Is Bear's Woe a Good Sign for the Market?
March 15, 2008; Page B2
Financial crises don't end until something gets broken. From the evidence of Friday, it looks like the something in question is going to be Bear Stearns.
What does that mean for your investments? The likely answer: The market may well be nearing its bottom.
A spectacular bankruptcy usually brings a crescendo of panicked selling and forces concerted intervention. Often, it marks the beginning of the end of a crash.
In this situation, the liquidity crisis is so bad that at one point early Friday a major bond institution couldn't even sell Treasurys for a bit. A senior figure there told me his usual buyers among the Wall Street houses had shut their windows in panic.
Successful investing isn't easy, but it's simple: Buy low, sell high. Steeling yourself to buy low, when everyone else is selling, is what makes it hard.
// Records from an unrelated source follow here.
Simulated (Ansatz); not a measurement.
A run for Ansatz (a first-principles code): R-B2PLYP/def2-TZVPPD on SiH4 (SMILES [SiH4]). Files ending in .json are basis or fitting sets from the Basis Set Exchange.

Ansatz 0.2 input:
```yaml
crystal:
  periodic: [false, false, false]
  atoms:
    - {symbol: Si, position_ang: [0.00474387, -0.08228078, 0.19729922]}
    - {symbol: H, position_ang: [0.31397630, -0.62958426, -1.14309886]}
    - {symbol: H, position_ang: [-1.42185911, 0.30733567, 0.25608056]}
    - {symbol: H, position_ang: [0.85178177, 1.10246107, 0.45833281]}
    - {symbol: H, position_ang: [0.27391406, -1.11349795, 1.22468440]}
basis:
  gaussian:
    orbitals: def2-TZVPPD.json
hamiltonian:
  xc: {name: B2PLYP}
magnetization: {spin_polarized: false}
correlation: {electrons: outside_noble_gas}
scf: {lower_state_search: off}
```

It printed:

Think of how many people were telling you to buy the Dow at 14000. Think how few are telling you to take a look now at 11900.
Like many contrarians, I tend to call market turns early. I was certainly early in some of my bearish calls on certain overinflated assets, like housing, in recent years. Markets tend to overshoot in both directions.
But if you are trying to save college funds for your 8-year-old, or to retire in 20 years' time, that's a detail.
Large-cap U.S. growth stocks are, on the whole, looking like a pretty reasonable value right now, and if you are investing for the longer term, instead of chasing next week's stock performance, that's positive.
You're buying top-quality companies on historically reasonable valuations. That's rarely a bad bet to make. Simple exchange-traded funds Dow Jones Wilshire Large Cap Growth ETF SPDR and Vanguard Mega Cap 300 Growth Fund will spread your money across a basket of high-quality blue-chip growth stocks, from Procter & Gamble to Microsoft.
As ever, I make absolutely no predictions whatsoever about short-term performance. Wall Street could jump 1,000 points or fall 1,000 points next week. That's why you shouldn't commit all your funds at once.
As for current talk of a "depression," no less, remember that another sign of a market bottom is when apocalyptic predictions become widespread.
The Great Depression wasn't caused by the financial panic of 1929. It happened only because of a string of policy blunders including tariffs and a tightened money supply that followed the panic. Fed Chairman Ben Bernanke, a student of the Great Depression, knows this full well.
The worse the situation now, the more the federal government will have to step in to provide liquidity. And that can mean only one thing for inflation.
The big losers over time won't be those holding equities, which after all offer some hedge against inflation. It will be anyone rushing into Treasurys.